The United States District Court for the Eastern District of Pennsylvania, applying Pennsylvania law, found that an attorney “knew or should have known” he might get sued for (allegedly) botching a settlement term sheet where a worker’s compensation review board publicly criticized his handling of the settlement, even though his client did not appear angry at the time. Zavodnick, Zavodnick & Lasky, LLC v. Nat’l Liab. & Fire Ins. Co., 2019 WL 1003157 (E.D. Pa. Mar. 1, 2019). Because the insured attorney knew the relevant facts before his professional liability policy incepted, the district court granted the insurer’s motion for summary judgment that there was no coverage.
An electrician working at a private residence fell in a hole. He applied for, and began receiving, worker’s compensation (WC) benefits. The electrician then retained the insured attorney to bring a personal injury (PI) suit against the homeowner. By statute, the electrician’s recovery in the PI suit would be subject to a subrogation lien by the WC insurer in an amount equal to the benefits already paid (then, $229,000), and a settlement higher than that would also create a credit in the WC insurer’s favor towards any WC payments due in the future, absent an express written waiver by the WC insurer.
With a $350,000 settlement on the table in the PI suit, the insured attorney called the WC insurer to see if it would waive all of its statutory rights in exchange for a payment equal to one-third of the benefits already paid. Confusion ensued over whether the proposal was for one-third of $229,000 or one-third of $350,000 and whether the WC insurer was waiving its right to a credit for future benefits. While resolving the first issue, the insured attorney opted not to press for clear written confirmation regarding waiver of the credit for future benefits as required by the statute.
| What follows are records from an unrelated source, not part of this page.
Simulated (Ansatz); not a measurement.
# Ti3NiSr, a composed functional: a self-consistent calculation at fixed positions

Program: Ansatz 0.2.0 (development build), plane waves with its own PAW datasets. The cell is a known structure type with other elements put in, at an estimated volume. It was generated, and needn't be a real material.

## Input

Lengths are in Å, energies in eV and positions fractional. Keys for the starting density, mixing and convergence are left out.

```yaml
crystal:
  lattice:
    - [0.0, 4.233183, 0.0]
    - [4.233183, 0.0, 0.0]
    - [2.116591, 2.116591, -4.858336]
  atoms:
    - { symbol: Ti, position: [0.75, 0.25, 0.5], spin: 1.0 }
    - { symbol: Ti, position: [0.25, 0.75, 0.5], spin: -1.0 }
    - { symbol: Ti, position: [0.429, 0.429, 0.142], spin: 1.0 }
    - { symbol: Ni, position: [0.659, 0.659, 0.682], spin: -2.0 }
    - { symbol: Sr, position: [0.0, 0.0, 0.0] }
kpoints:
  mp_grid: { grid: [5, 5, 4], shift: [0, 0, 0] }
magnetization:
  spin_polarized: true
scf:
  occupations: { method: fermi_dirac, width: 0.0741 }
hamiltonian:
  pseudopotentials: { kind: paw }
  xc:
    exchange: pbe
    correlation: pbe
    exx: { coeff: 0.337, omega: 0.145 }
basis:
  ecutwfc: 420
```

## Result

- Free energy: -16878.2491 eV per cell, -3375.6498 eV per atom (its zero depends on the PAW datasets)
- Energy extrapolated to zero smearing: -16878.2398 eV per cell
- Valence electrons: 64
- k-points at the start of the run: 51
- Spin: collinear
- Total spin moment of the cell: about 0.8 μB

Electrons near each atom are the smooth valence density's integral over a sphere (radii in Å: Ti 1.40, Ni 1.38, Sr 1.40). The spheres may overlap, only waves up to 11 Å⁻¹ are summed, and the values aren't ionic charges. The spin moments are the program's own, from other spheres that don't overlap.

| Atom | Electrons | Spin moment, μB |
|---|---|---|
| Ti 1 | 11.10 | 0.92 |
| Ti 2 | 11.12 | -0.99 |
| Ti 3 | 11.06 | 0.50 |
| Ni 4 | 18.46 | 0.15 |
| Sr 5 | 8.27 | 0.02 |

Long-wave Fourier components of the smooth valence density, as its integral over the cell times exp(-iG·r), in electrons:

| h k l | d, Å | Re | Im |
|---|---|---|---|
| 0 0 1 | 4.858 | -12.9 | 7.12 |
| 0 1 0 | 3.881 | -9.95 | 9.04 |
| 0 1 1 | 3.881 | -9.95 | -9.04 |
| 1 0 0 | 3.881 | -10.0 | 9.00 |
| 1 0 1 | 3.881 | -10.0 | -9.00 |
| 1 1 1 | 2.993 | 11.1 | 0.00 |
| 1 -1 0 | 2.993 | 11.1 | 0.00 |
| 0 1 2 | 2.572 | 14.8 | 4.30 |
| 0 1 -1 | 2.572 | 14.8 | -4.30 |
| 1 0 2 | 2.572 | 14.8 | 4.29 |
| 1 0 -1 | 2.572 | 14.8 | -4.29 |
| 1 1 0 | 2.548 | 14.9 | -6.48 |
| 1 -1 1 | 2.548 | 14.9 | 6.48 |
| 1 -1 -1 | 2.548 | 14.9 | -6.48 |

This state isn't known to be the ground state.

The WC insurer subsequently moved the WC review board for a credit of over $153,000. In the written decision granting the credit, the WC review board criticized the insured attorney’s handling of the settlement. The electrician expressed frustration with others involved in the process, but not with the insured attorney. The electrician later asked for a copy of his file, however, which the insured attorney conceded at his deposition in the coverage action is often a bad sign.
The insured attorney later renewed his professional liability policy. He indicated on the application that he was not aware of an error or omission that might lead to a suit. A condition precedent to coverage was that, prior to the inception of the policy, no insured “knew or should have known” of a circumstance that might give rise to a claim.
In the coverage action, the court applied Pennsylvania’s two-step analysis for determining whether a prior knowledge provision applies to bar coverage. First, the court determines what the insured knew at the relevant time. Second, the court asks whether an objectively reasonable attorney, in possession of those facts, would have a basis to believe that a claim might be made against them. Of the facts recited above, the court focused on the express blame laid at the insured attorney’s feet by the WC review board. While this might not be dispositive in the underlying malpractice suit, the coverage court wrote, it was a “strong indicator” that an objectively reasonable attorney would conclude that a malpractice suit might be coming. The court observed that it was “irrelevant,” under the two-step analysis, that the insured attorney might have subjectively believed that a claim was unlikely based on his relationship with, and knowledge of, the client.